In order to compare different models, it’s helpful to know which measurements are used. Power is usually measured in terms of air flow—that is how quickly the air comes out of the machine. Look for a rating in either miles per hour (mph) or cubic feet per minute (cfm). Experts say that the latter is a more accurate measurement, but manufacturers vary in how they measure it (e.g., with or without the blowing tube), so it’s best to use both. Noise is rated in decibels (db).

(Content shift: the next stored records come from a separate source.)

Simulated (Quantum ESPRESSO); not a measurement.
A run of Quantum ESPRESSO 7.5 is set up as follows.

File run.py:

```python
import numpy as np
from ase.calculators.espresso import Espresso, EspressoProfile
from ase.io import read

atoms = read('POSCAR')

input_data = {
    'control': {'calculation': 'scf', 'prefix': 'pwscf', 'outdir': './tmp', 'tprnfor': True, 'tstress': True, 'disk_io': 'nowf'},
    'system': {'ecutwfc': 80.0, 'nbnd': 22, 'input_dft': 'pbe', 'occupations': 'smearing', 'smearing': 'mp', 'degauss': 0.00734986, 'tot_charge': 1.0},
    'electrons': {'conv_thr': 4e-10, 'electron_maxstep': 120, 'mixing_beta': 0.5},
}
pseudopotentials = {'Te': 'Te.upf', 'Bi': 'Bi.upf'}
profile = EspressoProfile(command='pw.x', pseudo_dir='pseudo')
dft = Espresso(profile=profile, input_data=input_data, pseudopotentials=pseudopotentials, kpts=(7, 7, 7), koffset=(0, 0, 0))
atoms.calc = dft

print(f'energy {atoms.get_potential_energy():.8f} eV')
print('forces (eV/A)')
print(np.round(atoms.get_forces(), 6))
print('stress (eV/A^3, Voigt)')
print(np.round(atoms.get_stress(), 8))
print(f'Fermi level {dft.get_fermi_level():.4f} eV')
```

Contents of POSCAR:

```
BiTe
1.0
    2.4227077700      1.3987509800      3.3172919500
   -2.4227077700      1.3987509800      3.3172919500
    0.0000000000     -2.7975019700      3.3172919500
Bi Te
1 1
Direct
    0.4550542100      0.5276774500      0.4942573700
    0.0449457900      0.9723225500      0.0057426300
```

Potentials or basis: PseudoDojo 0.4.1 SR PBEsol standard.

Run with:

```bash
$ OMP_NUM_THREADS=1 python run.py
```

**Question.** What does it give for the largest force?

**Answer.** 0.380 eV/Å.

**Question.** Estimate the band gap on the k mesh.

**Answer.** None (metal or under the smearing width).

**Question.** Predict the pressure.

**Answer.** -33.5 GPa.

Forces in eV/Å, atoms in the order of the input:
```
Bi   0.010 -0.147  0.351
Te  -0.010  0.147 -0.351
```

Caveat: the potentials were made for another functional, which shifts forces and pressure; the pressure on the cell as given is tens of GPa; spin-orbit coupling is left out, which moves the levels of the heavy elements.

Choosing the best leaf vacuum is first and foremost a function of evaluating the unit’s mulching capacity or ratio, which shows how much the leaves are compressed when they’re mulched. This means that under ideal conditions, a leaf vacuum with a ratio of 16:1 will chop 16 bushels of leaves into 1 bushel of bits. Be aware, however, that many factors will affect the leaf vacuum’s actual performance—the type of leaves, wetness, etc. Look for a high mulching ratio and a metal impeller, which will be much less likely to break than the plastic variety.

More Factors in Choosing the Best Leaf Blowers/Leaf Vacuums

Before you buy, you should also check into your local ordinances and with lawn and garden care professionals. Some communities limit or ban the type of blower you can use, so professionals might know which ones are best for the city. If possible, check the noise level of your leaf blower before making a final purchase. Receipts and a liberal return policy may work, too. Weight can also be a factor, especially when it comes to using a handheld blower for a long time. A variable-speed blower is a good idea, since lower speeds protect plants and flower beds from overly powerful blasts. Features such as flared and swiveling nozzles make it easier to shepherd leaves into a neat pile, and many blowers/vacuums offer a no-tools nozzle change. Being informed about these options will help you to choose the right blower for you.


  1. Bob Wileman, November 22:

    Useful general article which gave me some clear guidelines. I would only add that in my experience the vacuum machines choke up and jam too easily especially when lifting wet leaves. I would therefore only recommend them for small gardens.

  2. Irving Aponte, May 12:

    Very keen guidelines to choose the best leaf blower. I keep confusing with several types of leaf blower while choosing as there are many in numbers. Your article has clear cut idea on getting the right kind of leaf blowers in an easy touch.

  3. Kyle, August 27:

    Great information. It looks like you might have left off one the cordless electric leaf blower, which I think is becoming more and more popular these days. Thanks for sharing.